When Congress returns from its August recess, the fireworks will come from three interrelated issues—counterterrorism, border and port security, and national security. Republicans, not coincidentally, enjoy a political advantage on all three and expect extensive media coverage of these high-profile issues to give them a much-needed political boost going into the November elections.
Though the fall session will be brief, congressional leaders hope to force votes on some or all of the following:
• One or more bills to clarify the legality of National Security Agency programs to monitor phone calls, financial transactions and other communications involving suspected terrorists and persons in the U.S.
• Legislation granting explicit approval for the military tribunals used to prosecute suspected terrorists at Guantanamo Bay. (The Supreme Court ruled in its Hamdan decision that the current system lacks proper authorization from Congress.)
• A legislative enhancement of our port security that would establish more stringent security standards for ports and authorize an additional $5.5 billion for port security needs.
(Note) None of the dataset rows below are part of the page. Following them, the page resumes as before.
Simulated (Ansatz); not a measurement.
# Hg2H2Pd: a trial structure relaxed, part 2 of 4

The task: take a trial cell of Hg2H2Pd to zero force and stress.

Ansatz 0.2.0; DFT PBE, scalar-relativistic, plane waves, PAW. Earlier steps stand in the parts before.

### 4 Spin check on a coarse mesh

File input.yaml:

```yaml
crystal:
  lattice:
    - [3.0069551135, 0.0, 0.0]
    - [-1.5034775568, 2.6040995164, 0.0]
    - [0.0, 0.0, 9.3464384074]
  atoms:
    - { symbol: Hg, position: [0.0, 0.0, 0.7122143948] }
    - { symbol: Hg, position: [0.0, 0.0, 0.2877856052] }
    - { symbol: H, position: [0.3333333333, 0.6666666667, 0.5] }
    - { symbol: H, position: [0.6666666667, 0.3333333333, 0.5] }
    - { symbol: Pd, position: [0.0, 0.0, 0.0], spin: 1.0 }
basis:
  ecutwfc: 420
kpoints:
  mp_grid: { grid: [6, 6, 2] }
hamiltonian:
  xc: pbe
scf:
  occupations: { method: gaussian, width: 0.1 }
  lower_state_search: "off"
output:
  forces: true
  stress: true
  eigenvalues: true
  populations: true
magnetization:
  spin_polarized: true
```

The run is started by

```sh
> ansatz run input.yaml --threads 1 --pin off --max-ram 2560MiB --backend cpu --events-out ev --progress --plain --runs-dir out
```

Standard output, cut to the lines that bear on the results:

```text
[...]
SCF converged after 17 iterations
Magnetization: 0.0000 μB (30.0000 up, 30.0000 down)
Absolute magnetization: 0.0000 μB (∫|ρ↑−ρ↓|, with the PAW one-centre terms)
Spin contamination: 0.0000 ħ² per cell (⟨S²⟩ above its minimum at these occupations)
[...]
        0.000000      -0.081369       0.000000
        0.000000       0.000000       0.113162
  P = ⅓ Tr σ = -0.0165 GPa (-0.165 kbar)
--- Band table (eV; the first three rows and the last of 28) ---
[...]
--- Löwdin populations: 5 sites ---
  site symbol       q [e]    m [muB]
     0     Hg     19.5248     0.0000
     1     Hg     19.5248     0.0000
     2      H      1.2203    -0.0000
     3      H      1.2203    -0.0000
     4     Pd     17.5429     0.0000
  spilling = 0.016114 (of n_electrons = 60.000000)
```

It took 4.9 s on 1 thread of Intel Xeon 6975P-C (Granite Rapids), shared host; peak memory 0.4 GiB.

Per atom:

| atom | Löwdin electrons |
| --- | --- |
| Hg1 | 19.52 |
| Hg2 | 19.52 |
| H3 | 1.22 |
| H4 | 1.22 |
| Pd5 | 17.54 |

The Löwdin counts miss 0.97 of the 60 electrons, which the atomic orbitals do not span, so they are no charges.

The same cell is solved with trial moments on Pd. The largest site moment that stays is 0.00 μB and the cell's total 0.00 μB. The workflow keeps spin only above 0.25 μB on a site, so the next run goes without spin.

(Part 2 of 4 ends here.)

• Final approval of the annual spending bills for the Pentagon and the Department of Homeland Security.
• A second attempt to confirm John Bolton as U.S. ambassador to the United Nations.
Congressional leaders may try to advance other legislative initiatives such as those relating to offshore drilling for oil and natural gas, lobby reform, the presidential line-item veto and a bill to allow small businesses to form larger groups in order to buy more affordable health insurance. Because each is controversial and would therefore prompt Democratic filibusters, none stands a realistic chance of receiving that most precious commodity—floor time. Senate Majority Leader Bill Frist (R.-Tenn.) and House Speaker Dennis Hastert (R.-Ill.) are determined to end the fall session in late September to give politically endangered Republicans six uninterrupted weeks to return to their districts and campaign.
The one exception will be the anti-terrorism agenda listed above. Republican leaders will be more than happy if their Democratic colleagues erect procedural hurdles against these efforts to fight terrorist organizations. After all, the world will be watching.
And erect them the Democrats will.
Case in point: the controversial August 17 decision by federal District Court Judge Anna Diggs Taylor that the Bush Administration’s terrorist surveillance program was unconstitutional. Taylor, an appointee of President Jimmy Carter, accepted the arguments of the lead plaintiff, the ACLU, that the program violates privacy and free speech rights, the constitutional separation of powers and the Foreign Intelligence Surveillance Act, which created special courts to assess the legality of secret surveillance within the United States.
Republicans denounced the decision. “We stop terrorists,” Speaker Hastert said, “by watching them, following them, listening in on their plans and then arresting them before they can strike. Our terrorist surveillance programs … saved the day by foiling the London terror plot.” House Intelligence Committee Chairman Pete Hoekstra (R.-Mich.) said: “It is disappointing that a judge would take it upon herself to disarm America during a time of war.”
Yet leading Democrats rushed to the microphones to praise Taylor’s decision. The senior Democrat on the Senate Intelligence Committee, Jay Rockefeller (D.-W.Va.), labeled the terrorist surveillance program the Bush Administration’s “tragic failure.” Senate Minority Leader Harry Reid (D.-Nev.) said the administration now must “work with the Congress to develop effective tools to defeat terrorists.” Translation: We Dems will proudly oppose initiatives that offend our civil-libertarian sensibilities.
Frist, it now appears, will grant Reid his wish and bring to the Senate floor in September the National Security Surveillance Act of 2006, authored by Senate Judiciary Chairman Arlen Specter (R.-Pa.). The bill authorizes the surveillance program and, significantly, acknowledges “the constitutional authority of the President” to conduct terrorist surveillance. Its preamble, moreover, makes a case for the program that will be hard to dispute on the campaign trail. Federal anti-terrorism investigators, it says, should have “tools at least as broad as those used by federal agents investigating domestic crimes” such as “drug conspiracies and money-laundering rings.”
However, Specter’s bill encompasses but one part of the broader anti-terrorist agenda.
Other parts of that agenda may be brought to the floor in other bills such as the Pentagon and Homeland Security spending bills, but the best floor strategy, as argued in this column last week, would be to give all of these anti-terrorism initiatives a unique identity by bundling them together into one robust legislative package. Call it Patriot Act II. There’s no better way to give the voters a single opportunity to assess the anti-terrorist agenda and judge their elected officials accordingly.